Many people do not realize the differences between kinds of downloadable software. Software, share ware, free ware–they all have a download link and they are all readily available online, so why should you care if they aren’t the same? The differences lie solely in how you are allowed to use the program, which as the user, should be very important to you. Below are breakdowns of what each kind of software is and how you can and cannot use it.
The standard software that most people are used to using. Purchased software programs you may be familiar with include Adobe Photoshop, CorelDRAW and the Microsoft Windows operating system. This software is professionally made and can generally be relied upon to be high-quality. Nearly all purchased software comes with some kind of technical support should it glitch or need updates. The catch is that none of this software is free; even downloadable copies must be purchased (if you find a copy for free download, it isn’t a legal copy) and many come with a unique key code to enter in order to prevent illegal distribution.

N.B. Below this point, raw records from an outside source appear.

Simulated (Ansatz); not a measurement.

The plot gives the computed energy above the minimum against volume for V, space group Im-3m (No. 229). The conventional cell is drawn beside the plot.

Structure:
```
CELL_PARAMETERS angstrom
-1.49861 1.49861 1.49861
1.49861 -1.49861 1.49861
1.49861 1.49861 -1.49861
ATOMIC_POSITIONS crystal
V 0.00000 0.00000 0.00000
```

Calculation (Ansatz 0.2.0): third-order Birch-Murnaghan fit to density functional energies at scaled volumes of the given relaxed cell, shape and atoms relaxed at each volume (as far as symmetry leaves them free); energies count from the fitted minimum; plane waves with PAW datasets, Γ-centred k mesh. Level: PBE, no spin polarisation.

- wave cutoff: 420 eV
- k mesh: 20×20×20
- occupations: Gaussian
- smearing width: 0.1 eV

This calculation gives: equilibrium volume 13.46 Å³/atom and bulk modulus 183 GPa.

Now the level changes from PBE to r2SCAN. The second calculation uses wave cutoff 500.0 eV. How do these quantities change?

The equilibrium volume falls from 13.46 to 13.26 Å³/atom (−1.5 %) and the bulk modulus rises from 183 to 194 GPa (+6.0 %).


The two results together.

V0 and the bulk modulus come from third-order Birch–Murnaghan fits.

Often just as good as the average purchased software, share ware is free to use for a trial period (a week to a month, usually), after which it generally stops working unless you purchase a full copy. Some shareware programs allow limited use of the full program’s features, while others allow full use but limit the number of times you can save files created with the program. Some well-known share ware programs are Noteworthy Composer and the WinRAR compression software. May or may not have tech support.
Full programs free to use by anyone, even professionally. Generally as-is with no tech support. Quality can vary greatly, but free ware is great when you find a quality free program such as The GIMP or Inkscape.